Different isotopologues (same molecule, same structure, different constituent isotopes) also yield different Standard InChI(Key)s. Note that in the case of isotopologues, ONLY the elements in the species that differ from the most abundant isotopes should have their isotopes explicitly specified. (See also the last section of this document.)

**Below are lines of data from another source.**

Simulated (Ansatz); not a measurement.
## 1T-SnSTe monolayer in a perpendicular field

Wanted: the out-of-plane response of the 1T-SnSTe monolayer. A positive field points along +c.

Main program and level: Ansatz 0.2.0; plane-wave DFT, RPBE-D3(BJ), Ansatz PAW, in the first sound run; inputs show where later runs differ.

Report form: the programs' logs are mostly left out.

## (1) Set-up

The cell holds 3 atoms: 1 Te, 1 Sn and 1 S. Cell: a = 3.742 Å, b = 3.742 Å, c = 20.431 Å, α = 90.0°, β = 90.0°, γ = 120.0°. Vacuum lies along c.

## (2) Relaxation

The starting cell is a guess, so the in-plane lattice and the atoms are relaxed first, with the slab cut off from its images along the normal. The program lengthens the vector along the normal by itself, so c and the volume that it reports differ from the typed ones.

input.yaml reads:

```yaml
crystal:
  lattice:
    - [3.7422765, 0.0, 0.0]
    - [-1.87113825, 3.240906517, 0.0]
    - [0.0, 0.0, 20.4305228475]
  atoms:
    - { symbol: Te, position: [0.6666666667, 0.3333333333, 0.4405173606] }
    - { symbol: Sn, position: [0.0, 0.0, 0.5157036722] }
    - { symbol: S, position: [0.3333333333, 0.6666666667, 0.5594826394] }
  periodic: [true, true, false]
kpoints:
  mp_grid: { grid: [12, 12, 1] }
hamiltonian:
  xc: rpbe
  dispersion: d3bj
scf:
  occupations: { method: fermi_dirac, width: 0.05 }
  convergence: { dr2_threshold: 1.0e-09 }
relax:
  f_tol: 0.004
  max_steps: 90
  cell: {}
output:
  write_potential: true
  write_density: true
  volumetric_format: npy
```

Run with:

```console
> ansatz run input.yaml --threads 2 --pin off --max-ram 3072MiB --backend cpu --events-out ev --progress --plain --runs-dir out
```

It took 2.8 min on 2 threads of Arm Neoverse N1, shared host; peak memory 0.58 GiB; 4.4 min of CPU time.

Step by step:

The example below is for C-13 Methane:
SMILES:
[13CH4]
or (explicitly specifying hydrogen):
[13C]([H])([H])([H])[H]
CML:
<molecule id="CH4-2">
<atomArray>
<atom id="C1" elementType="C" isotopeNumber="13"/>
<atom id="H1" elementType="H"/>
<atom id="H2" elementType="H"/>
<atom id="H3" elementType="H"/>
<atom id="H4" elementType="H"/>
</atomArray>
<bondArray>
<bond atomRefs2="C1 H1" id="C1_H1" order="S"/>
<bond atomRefs2="C1 H2" id="C1_H2" order="S"/>
<bond atomRefs2="C1 H3" id="C1_H3" order="S"/>
<bond atomRefs2="C1 H4" id="C1_H4" order="S"/>
</bondArray>
</molecule>
Both inputs will result in the following InChI and InChIKey:
InChI=1S/CH4/h1H4/i1+1
VNWKTOKETHGBQD-OUBTZVSYSA-N
Note that the first 14 characters of the InChIKey are identical to the one generated above for C-12 methane.
In principle, simple InChIs can be hand-produced (e.g. for elements) and the InChI Trust Software API used to generate the InChIKey. However, use of this mechanism to generate InChI(Key)s is unwise. A good illustration of the problem is the generation of an InChI for the Hydrogen Ion (i.e. the proton):
INCORRECT:
InChI=1S/H/q+1
ASSFXGJQJOXDAB-UHFFFAOYSA-N
CORRECT:
InChI=1S/p+1
GPRLSGONYQIRFK-UHFFFAOYSA-N
InChI uses a defined algorithm (see earlier) to generate IDs for complex structures. These must not be hand-generated or guessed.
InChI assumes the average (terrestrial) abundance when the isotope is not specified in the originating format.
This affects the 31 elements in the table below.
Species that contain the most abundant elements should NOT specify the isotope. This ensures compatibility of InChI(Key)s with external databases (e.g. NIST).
If specificity is required in any of the 31 exceptions, the affected element (and only that element) should have its isotope specified when generating the InChI and InChIKey.
Table of InChI Assumed Isotope Masses when isotope not explicitly specified
Element | Symbol | Most Abundant Isotope Mass | InChI Assumed Mass |
Nickel | Ni | 58 | 59 |
Copper | Cu | 63 | 64 |
Zinc | Zn | 64 | 65 |
Gallium | Ga | 69 | 70 |
Germanium | Ge | 74 | 73 |
Selenium | Se | 80 | 79 |
Bromine | Br | 79 | 80 |
Zirconium | Zr | 90 | 91 |
Molybdenum | Mo | 98 | 96 |
Ruthenium | Ru | 102 | 101 |
Silver | Ag | 107 | 108 |
Cadmium | Cd | 114 | 112 |
Tin | Sn | 120 | 119 |
Antimony | Sb | 121 | 122 |
Tellurium | Te | 130 | 128 |
Xenon | Xe | 132 | 131 |
Barium | Ba | 138 | 137 |
Neodymium | Nd | 142 | 144 |
Samarium | Sm | 152 | 150 |
Europium | Eu | 153 | 152 |
Gadolinium | Gd | 158 | 157 |
Dysprosium | Dy | 164 | 163 |
Erbium | Er | 166 | 167 |
Ytterbium | Yb | 174 | 173 |
Hafnium | Hf | 180 | 178 |
Rhenium | Re | 187 | 186 |
Osmium | Os | 192 | 190 |
Iridium | Ir | 193 | 192 |
Mercury | Hg | 202 | 201 |
Thallium | Tl | 205 | 204 |
Lead | Pb | 208 | 207 |